Craiglee Shiraz 2017
Sunbury and the Macedon Ranges winemakers are ecstatic. One respondent rated the ripening conditions as the best this century, another went back further to the 1990s. Overall, low to moderate yields will be very high quality. JAMES HALLIDAY
finding a Cornas or Hermitage with the same finesse and complexity as a good Craiglee Shiraz would be a frighteningly expensive exercise MAX ALLEN
Pat and Dianne Carmody are what you might call salts of the earth, and make literally exceptional wines that have an unusual capacity to age JANCIS ROBINSON MW
A winery with a proud 19th-century record, Craiglee recommenced winemaking in 1976 after a prolonged hiatus. Produces one of the finest cool climate Shirazs in Australia, redolent of cherry, licorice and spice. JAMES HALLIDAY
Not an exaggeration to say this is one of my favourite Australian Shiraz. It is a little hard to remove the sentimentality attached to these wines for me, but I like to think I am a professional enough taster to examine a wine on its merits and make an educated estimation of the quality. It is my opinion that this wine is grouse. I don’t think you can use that descriptor for a wine produced anywhere outside of Australia but it does work for something like this.
I have never been shy in my praise for the Shiraz produced at Craiglee. In fact I have probably annoyed more than a few people by telling them how much I love these wines.
Rather than recap the story, which most people will be familiar with. Or go through all the accolades and praise that has been heaped on this wine over the decades gone by, this time I thought I would simply say this is a great rendition of classically styled Craiglee. The kind of wines that I fell in love with in the early days of my career and have continued to cherish throughout my time in the trade. You may recall my rant when his cheaper JADV was released? If not the summary is that 2017 is a vintage that feels like Craiglee of days gone by for me. I felt like that with the JADV and that was reaffirmed with the Shiraz.
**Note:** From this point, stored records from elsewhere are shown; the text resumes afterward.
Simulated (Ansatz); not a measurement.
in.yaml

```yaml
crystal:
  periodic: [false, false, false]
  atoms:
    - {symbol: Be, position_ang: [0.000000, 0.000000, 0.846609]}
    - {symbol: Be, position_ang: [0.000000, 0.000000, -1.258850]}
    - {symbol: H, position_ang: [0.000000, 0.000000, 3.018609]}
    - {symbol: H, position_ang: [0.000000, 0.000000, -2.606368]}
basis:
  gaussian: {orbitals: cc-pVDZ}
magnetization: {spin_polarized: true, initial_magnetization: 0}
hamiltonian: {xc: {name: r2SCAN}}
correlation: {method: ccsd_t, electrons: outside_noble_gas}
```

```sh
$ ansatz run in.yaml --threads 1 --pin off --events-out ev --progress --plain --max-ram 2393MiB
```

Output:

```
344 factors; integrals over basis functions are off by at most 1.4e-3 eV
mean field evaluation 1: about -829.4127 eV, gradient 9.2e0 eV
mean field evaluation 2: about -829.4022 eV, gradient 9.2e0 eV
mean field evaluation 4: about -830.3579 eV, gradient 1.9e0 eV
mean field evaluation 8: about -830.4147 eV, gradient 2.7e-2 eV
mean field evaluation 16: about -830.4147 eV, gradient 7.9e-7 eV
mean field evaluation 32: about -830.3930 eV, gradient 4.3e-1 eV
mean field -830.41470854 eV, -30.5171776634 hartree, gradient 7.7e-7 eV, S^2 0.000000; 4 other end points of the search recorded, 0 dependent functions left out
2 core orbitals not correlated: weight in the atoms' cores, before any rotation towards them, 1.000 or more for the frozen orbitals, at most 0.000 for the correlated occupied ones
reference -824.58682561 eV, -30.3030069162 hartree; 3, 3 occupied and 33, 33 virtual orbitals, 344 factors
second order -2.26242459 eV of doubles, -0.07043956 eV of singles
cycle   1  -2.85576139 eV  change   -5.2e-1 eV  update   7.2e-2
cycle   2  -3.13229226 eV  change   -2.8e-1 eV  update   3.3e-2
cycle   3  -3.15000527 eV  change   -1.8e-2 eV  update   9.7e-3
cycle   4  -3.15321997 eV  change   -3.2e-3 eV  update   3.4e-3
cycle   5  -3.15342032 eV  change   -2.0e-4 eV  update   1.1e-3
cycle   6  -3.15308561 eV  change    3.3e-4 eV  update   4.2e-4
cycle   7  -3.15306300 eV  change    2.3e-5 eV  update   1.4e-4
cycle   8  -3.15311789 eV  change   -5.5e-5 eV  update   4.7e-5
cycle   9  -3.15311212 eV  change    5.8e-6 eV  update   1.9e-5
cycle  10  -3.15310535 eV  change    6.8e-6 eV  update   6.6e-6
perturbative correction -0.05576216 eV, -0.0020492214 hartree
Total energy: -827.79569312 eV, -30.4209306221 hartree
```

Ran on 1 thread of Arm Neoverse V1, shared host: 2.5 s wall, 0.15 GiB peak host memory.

I got a text from Michael the other day, around dinner time actually, it read “how do you rate that Craiglee mate?”. These kinds of messages from Michael usually lead in to some discussion about if a wine lives up to its reputation or one of us shaking our heads wondering what all the fuss is about. I replied with “It’s good!”. Wasn’t sure at that point if I had missed something and the big boss was going to school me on it. Turns out he just wanted to say “I think it’s classic Graiglee. Like one of the originals made by them”. What do they say? Great minds think alike, but so do Michael and I when it comes to wine.
He also pointed went on to say “I really like it, almost like the fragrance of the thing more than drinking it”. That is very much old school Craiglee for me. They are aromatically enticing when young but they hold a lot of their potential in reserve for later. It’s why they can be overlooked a lot in their youth. They are wines that grow in and transform beautifully with time.
It’s all class and true pedigree. No crazy analogies from me here. No spiels about how this wine will transform your life. I think Michael and Jane (review below) have conveyed my thoughts in a manner more befitting a wine of this stature than I tend to do when I get excited.
It’s a classic Craiglee and one day it will grow in to something special to behold.